According to figures released by the Conference Board last week, Americans are more confidence about the economy and labor market than they have been in the last 17 years. The confidence index rose to 129.5 last month, while the board’s consumer expectations index rose to 113.3. This is the highest reading since September 2000. Both indices measure how consumers are feeling about the future state of the economy and jobs markets. When the indices rise, the move is usually accompanied by a rise in household spending, a particularly important factor in the Q4 economic outlook thanks to the holiday season.
2017 consumers proved true to history. More consumers said that in addition to feeling good about the economy and the jobs market, they would be “stepping up purchases of appliances and big-ticket items,” including vacations, Bloomberg reported. “Consumers are entering the holiday season in very high spirits and foresee the economy expanding at a healthy pace into the early months of 2018,” said director of economic indicators at the Conference Board, Lynn Franco.
When consumer confidence rises, it generally carries the national housing market with it. Not surprisingly, when consumers feel optimistic about their employment opportunities and the larger economy, they are more likely to feel able to get a mortgage (thereby increasing the number of active potential buyers in the population), more likely to consider buying a home (the Conference Board said that three percent more Americans now believe it is a good time to buy than did last quarter), and feel less worry about the future (making it more likely they will put down roots).
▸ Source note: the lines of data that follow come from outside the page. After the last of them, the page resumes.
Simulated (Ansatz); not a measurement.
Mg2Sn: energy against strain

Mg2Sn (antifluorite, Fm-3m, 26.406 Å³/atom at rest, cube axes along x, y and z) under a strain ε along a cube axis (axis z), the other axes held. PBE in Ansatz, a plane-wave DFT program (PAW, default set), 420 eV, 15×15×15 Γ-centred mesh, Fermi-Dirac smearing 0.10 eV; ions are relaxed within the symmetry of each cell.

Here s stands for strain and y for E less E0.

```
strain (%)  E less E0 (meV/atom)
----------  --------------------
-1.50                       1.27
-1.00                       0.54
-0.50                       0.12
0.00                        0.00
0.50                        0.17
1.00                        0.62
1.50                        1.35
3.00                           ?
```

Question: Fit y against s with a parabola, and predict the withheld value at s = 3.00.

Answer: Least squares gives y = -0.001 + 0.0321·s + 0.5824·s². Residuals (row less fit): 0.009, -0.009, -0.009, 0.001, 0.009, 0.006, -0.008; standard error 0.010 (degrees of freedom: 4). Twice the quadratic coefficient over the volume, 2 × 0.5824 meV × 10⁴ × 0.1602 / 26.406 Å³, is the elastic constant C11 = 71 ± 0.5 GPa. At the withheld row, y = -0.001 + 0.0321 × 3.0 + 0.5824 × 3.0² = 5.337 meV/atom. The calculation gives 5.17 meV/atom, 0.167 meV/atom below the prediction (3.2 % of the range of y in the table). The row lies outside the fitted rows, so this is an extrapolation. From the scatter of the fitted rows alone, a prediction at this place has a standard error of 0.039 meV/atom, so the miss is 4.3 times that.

“Stronger business and consumer morale typically lead to even more hiring and spending, which in turn encourages more households to make big decisions, like buying a home,” observed National Association of Realtors (NAR) chief economist Lawrence Yun. Karen Highland, of Frederick Real Estate Online, called the process of increased consumer confidence causing first-time buyers to be positive about job stability and “put that confidence into action” a “trickle-up effect” in real estate “because the first-time buyer often frees up the move-up buyer, and on and on.”
While national numbers like these are useful as indicators, real estate investors must also evaluate consumer confidence on a local level to determine whether Highland’s “trickle-up effect” is, well, in effect in their target market. Local gauges can help with this, as can tracking local employment trends and evaluating the status of local employers and local economic growth.